Class X Session 2023-24 Question 24

 MATH SAMPLE QUESTION PAPER

Class X Session 2023-24

MATHEMATICS STANDARD (Code No.041) 

Question 24

\[if\; \tan(A + B) =\;\sqrt{3} \; and \;\tan(A - B) =\;\frac{1}{\sqrt{3}}\] ,0° < A + B < 90°; A > B, find A and B.

Explanation:  

Given that :

\[ \tan(A + B) =\;\sqrt{3} \; and \;\tan(A - B) =\;\frac{1}{\sqrt{3}}\]

First, recognize the angles for which

\[\tan(\theta) = \sqrt{3} \; and \; tan(\theta) = \frac{1}{\sqrt{3}}\] we know that

\[\tan(60^{\circ}) = \sqrt{3} \; and \; tan(30^{\circ}) = \frac{1}{\sqrt{3}}\]

\[\ so,\; A+B \;= 60^{\circ} \; and \; A-B \;= 30^{\circ}\] now add the two equation , we get 

\[\ A+B \;= 60^{\circ},---(1)\] 

\[\ A-B \;= 30^{\circ},---(2)\]

\[\ so,\;(A+B)+(A-B)\;= 60^{\circ} + 30^{\circ}\]
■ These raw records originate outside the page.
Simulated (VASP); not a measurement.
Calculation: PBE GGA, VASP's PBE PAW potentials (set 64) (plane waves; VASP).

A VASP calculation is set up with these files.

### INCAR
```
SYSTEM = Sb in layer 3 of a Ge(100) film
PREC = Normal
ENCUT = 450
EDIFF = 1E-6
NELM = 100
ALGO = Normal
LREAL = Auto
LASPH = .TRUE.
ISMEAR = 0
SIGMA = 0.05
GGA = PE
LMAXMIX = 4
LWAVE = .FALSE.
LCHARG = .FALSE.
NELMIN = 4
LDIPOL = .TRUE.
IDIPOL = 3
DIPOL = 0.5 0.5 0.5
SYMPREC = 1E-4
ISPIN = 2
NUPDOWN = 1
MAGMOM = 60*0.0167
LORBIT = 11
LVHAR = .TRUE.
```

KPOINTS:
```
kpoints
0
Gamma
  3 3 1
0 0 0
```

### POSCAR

\[\ or,\;2A\;= 90^{\circ}\]

\[\ or,\;A\;= 45^{\circ}\]

Now Put A value in equation (1) and we get 

\[\ from (1),\;B\;= 60^{\circ} - 45^{\circ}\]

\[\therefore \; B\;= 15^{\circ}\]

\[Now \; A\;= 45^{\circ}\; and \; B\;= 15^{\circ}\]